In my book: American Phoenix, I write about the collapse of civilization,

In my book: American Phoenix, I write about the collapse of civilization, followed by an interval, before a more steady-state “civilization” appears. This stead-state “civilization” is dominated by machine-like hives, of enormous scale. If seen from space it looks like a couple dozen huge spiders, ravaging the Earth, and devouring it to the core.

In these mega-cities, most human being are slaves, each possessing a mechanical interface called an “inceptor”, through which daily contact via an inceptor booth, the machine tests for everything possible, and then delivers “adjustment” chemicals.

In accord with the legend of the Phoenix first there is fire of collapse, then life in the ashes as matters settle down, then finally rebirth. While most live in the mega-cities, there are many small places, like the town of Sanctuary, where magic knowledge keeps the Hives more or less at bay.

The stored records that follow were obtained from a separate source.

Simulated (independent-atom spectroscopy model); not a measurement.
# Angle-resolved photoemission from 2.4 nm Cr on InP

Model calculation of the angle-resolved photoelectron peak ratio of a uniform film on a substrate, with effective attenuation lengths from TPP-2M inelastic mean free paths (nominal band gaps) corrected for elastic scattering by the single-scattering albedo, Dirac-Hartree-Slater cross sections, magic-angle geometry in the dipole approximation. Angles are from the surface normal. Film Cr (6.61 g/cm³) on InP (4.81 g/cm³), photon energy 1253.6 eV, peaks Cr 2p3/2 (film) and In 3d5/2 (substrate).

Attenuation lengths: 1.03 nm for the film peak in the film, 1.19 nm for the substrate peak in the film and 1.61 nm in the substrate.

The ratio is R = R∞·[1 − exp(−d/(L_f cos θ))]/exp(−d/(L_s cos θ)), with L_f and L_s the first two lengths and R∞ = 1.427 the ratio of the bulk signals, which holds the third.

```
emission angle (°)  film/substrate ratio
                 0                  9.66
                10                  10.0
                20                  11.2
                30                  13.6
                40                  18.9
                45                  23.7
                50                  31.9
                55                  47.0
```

The middle “chapter” four (see outline below) called Rider’s Tale, has a story in it told by an unusual man, telling from that time’s point of view, the inner nature of our present day collapse. This story is next, where the character teller-of stories tries to help some people who are survivors of a recent terrible battle. The survivors have been saved, and are now there way to …

Everybody dreams. Night dreams and day dreams are not the same. In night dreams I entertain visitors. In day dreams I entertain myself. In night dreams the dead visit. In the day, I am among the living, even when dreaming.

Fantasy is good for the soul. The before-time died of too little fantasy and imagination. The story tellers tried, but the number lovers did not listen … they were too busy counting their gold.

A spirit-mind wrapped in numbers is cold and has no heart. A civilization without a heart commits suicide, in one way or another. Loving numbers is to already be dead to life.

The newly dead will visit us all over the next months. Out beyond us was a great sacrifice. Many of you here loved those who died out there. That love is a warmth they will seek. They will not be ready right away to leave the earth-time for the star-time. They will need us, and we will need them.

So in the night dreams we will entertain visitors.

But to do that rightly we have work to do. To help them and to help ourselves we have to remember, even the things we don’t want to remember.

In the before-time no one much understood about the dead. Few believed there was life after life. So the dead were not important, and the living suffered for ignoring them. A science of just numbers and no imagination killed civilization as surely as did the gold counters. So too a religion of stale ideas, frozen in time and space.

The before-time got old and then died. We of today live in the in-between-time. We live after the before-time, but not yet in the new-time.

We live in chaos and anarchy – the burning fire before the new Phoenix rises from the cold ashes of destruction.

For the new-time to come, we have to remember the imagination, and lose our attachment to dead and cold ideas. So in the next days, once we get to what might become your new home – the place we call Sanctuary – we have to start to remember those who just died.

So when you get to the campfires in Sanctuary be ready to tell stories about the life you were leading.  Even the bad things, even the horrible and terrible things. Especially the awful things, the things we most want not to remember.

It will be easier than you think because the dead will come and visit in the night and remind you.

Some times we call these kinds of dreams: Nightmares. They scare us, and we might even wake up screaming. But I promise you, if you tell of the scary dark things that visit in the night, over time they will visit less and less.

They want to leave, but before they can leave the earth-time to go to the star-time, they need to finish something. They need to finish finding out who they are. They got lost in life and didn’t find out who they are, and so when they die they don’t know, and they depend on us to tell them.

The great majority of the before-time civilization didn’t know what a human being was. They believed we were just things, bits of stuff, bound up in rules over which we had no powers. We came out of stuff, lived as stuff and then when we died, the stuff fell apart – dust to dust was the old saying.

Problem was the before-time civilization didn’t know how to count things of the heart, or count things of the imagination. That civilization taught us confusion and unreality, all the time claiming they were giving us reality. Why did something, to be real, have to be able to be counted?

So there will be work to come, but no hurry to do the work. It is work because it is hard, although at the same time it is play. It is hard because we are not used to doing it, not used to living out of the imagination and the heart to the degree we need to so live. We have to learn to stretch our imaginative and heart-string muscles as it were.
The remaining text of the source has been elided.